To: The Ox who wrote (11996)10/9/2003 5:56:26 PM
From: Return to Sender  Read Replies (1) | Respond to of 95399
 
Semiconductor Equipment . . . Gartner said growth prospects for 2003 semiconductor capital equipment have "dimmed" due to slow order momentum and low second-quarter sales. Gartner now expects chip capital spending to total $29.7 billion, up 7.9 percent from 2002, but down slightly from earlier projections of $29.9 billion. "Ultra-conservatism is holding back spending on new equipment, at least for the wafer fab," said Gartner managing vice president Klaus-Dieter Rinnen. "As harsh as it might sound for capital equipment vendors, the cautious investment behavior might actually be for the better of the industry."

Ultratech Stepper downgraded at Needham to Hold from Buy based on valuation. The firm says that discussions with several industry contacts suggest that laser thermal processing technology (LTP) may suffer from integration challenges in the spike anneal application. The firm also believes that early developers of 65nm process technology such as Intel and IBM are not adopting LTP for their 65nm processes, confirming their belief that the argument for adopting LTP is not as compelling as the stock reflects.

Boxmakers . . . Hewlett-Packard and Disney signed a 10-year pact that includes providing consumer computing services for Disney's new Mission: Space exhibit at Epcot Center in Florida. Additionally, Morgan Stanley's Rebecca Runkle said H-P is in position for a strong fourth quarter due to a new set of consumer products.

The Wall Street Journal's "Heard on the Street" column suggests Apple's iTunes music store is not necessarily a moneymaker. When the company originally introduced the store to the public, Apple's shares quickly skyrocketed from a 52-week low of around $13 to more than $20. The article suggests a repeat performance may be in the works as the company introduces the product to a wider audience next week. Currently, the service is available to just 3% of computer users with the co readying a version of the service for the 90%-plus who work in a Windows-based environment. However, the article suggests the company earns less than a dime on each song it sells from the store. Needham's analyst states, "the Music Store doesn't represent a major income opportunity for Apple". The company believes the service is a "trojan horse" to incite interest in the company's iPod music player.
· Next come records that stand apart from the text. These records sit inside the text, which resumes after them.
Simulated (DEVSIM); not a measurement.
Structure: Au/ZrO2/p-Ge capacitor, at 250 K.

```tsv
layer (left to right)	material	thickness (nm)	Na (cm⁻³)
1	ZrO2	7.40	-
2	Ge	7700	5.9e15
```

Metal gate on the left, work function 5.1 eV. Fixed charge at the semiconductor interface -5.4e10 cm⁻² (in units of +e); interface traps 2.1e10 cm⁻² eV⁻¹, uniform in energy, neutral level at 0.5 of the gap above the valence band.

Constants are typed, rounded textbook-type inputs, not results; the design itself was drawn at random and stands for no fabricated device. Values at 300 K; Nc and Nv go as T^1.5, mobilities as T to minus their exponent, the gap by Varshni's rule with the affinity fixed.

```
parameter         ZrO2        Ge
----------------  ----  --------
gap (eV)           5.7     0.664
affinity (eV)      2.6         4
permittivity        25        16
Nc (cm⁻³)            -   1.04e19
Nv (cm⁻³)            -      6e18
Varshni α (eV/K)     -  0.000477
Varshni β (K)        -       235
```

While there was no business update from Dell on its strategy conference call, COO Kevin Rollins was upbeat about Dell's growth prospects and competitive advantages that should enable the company to grow revenues to $60 billion by 2006 (2007). There was little new in the call today: COO Kevin Rollins highlighted Dell's structurally advantaged, low-cost model positions it well to grow share of wallet in existing markets and gain share in new large markets as they standardize. Rollins indicated if Dell were to achieve share in servers, storage, services and S&P similar to its 17%+ PC share, it would add $50 billion in annual revenues. Continue to like Dell as it remains the key beneficiary of major secular trends: 1) wireless and notebook mix shift; 2) shift from proprietary RISC/UNIX to Linux/Windows servers on low-cost hardware; and 3) growth in low-end/mid-range storage where Dell’s partnership with EMC should allow it to grow its presence – all areas where accelerating standardization plays into Dell’s model.

robblack.com

I think more of the threads normal contributors are posting on the AMAT no politics thread. In addition to a large number of thread participants having taken some profits earlier this year in hopes for a significant pullback we also have those who are still in cash.

Don, asked a while back for more input on how we all select stocks and got virtually no answers.

Perhaps more of us see this market as overvalued than we care to admit?

RtS



To: The Ox who wrote (11996)10/9/2003 7:46:10 PM
From: Sarmad Y. Hermiz  Read Replies (2) | Respond to of 95399
 
>> The thread has gotten awfully quite lately.

Michael, we're all distraught over the drop in the share price of Altera. What's the deal there ? I read one analyst downgrade saying that design wins are going to ASIC's instead of FPGA's. I thought the tide was running the other way.

But I have a different theory. Today ALTR and XLNX both dropped. I think these guys are fabless. And I wonder if all the talk of fabs running at 90% is giving rise to the assumption that costs will rise for the fabless chip vendors. And they will not be able to benefit from the higher margins associated with higher volumes. The benefit will go to the fab operator.

I just seemed suspicious that both companies dropped on an up day like today, while a fab owner like LSI held up OK.

Sarmad



To: The Ox who wrote (11996)10/9/2003 8:28:51 PM
From: Donald Wennerstrom  Read Replies (2) | Respond to of 95399
 
Michael, Yes, your are right - the thread has grown quiet.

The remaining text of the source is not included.